As an avid lover of brands who utilize social media, and especially of those who do it well, I’m always excited during major sporting events to see how marketers, via traditional media like tv and radio, will innovate and incorporate the many facets of it.
So naturally, the Super Bowl was just another excuse to gush over these things, as the 50 or 60 million dollar commercials spots have caught onto the fact that social media is a valuable tool for marketing campaigns. And this year’s game didn’t disappoint, strictly because I can’t recall one spot that didn’t have a hashtag visible so viewers could discuss the ad online, or a Twitter handle or Facebook page mentioned.
Considering that a year or two ago, so many brands would be unwilling to mention any social media at all, that is astounding. And really, really exciting for nerds like me. But the winner of all the on air spots, as well as the general digital media integration on Sunday was Oreo– by a long shot, too.
Not only did Oreo deliver an entertaining commercial, where library patrons literally fight over the cream and cookie parts of an oreo, all while staying quiet in the library, but Oreo decided to take its campaign a step further than that; a plug-in to its Instagram account was highlighted at the end of its commercial, where it invited Instagram users to tag @Oreo in their photos, and the brand would then select photos to recreate out of the cream and cookie parts of its product.

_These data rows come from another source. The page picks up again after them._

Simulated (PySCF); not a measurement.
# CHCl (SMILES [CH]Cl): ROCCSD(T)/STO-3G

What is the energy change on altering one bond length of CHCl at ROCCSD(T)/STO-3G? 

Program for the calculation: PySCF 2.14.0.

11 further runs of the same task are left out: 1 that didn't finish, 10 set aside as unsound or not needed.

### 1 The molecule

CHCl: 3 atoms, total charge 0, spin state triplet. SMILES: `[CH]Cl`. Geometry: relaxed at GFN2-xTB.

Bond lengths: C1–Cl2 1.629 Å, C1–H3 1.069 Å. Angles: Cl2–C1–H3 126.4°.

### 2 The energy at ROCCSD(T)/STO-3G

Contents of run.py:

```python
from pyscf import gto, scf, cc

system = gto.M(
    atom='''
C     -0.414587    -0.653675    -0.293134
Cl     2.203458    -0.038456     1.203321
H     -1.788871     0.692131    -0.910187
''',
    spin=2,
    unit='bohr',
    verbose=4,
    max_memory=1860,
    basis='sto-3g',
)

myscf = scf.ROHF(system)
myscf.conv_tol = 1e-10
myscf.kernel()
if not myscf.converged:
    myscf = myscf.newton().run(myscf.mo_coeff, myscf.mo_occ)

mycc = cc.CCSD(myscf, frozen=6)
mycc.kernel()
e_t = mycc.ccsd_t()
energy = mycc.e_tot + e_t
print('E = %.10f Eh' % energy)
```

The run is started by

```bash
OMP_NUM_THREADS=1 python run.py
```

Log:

No, I’m not kidding. Somewhere, Oreo employees put together a team of sculpting artists or graphic designers, or anyone willing to recreate Instagram photos out of Oreos. I’m not sure how they did it, but it was amazing. I don’t remember the exact number, either, but Oreo’s Instagram account gained over 20,000+ followers during the course of the game too. And they were the only brand to bring use Instagram in their Super Bowl marketing campaign. Bonus points all around.
But that’s not all– during the game’s 30 mintue blackout, when nobody knew what to do except tweet funny things about how Beyonce blew out the lights and make references to The Dark Knight Rises, Oreo used this downtime to highlight its product again. The brand tweeted a photo of a single oreo against a dark background, where the caption read, “You can still dunk in the dark.”
What an amazing example of a brand that is thinking on its feet, ready to provide content at a moment’s notice, and is wiling to adapt its strategies in real-time, to whatever relevant is happening, and whatever relevant things consumers are talking about. That’s 2013 marketing at its finest.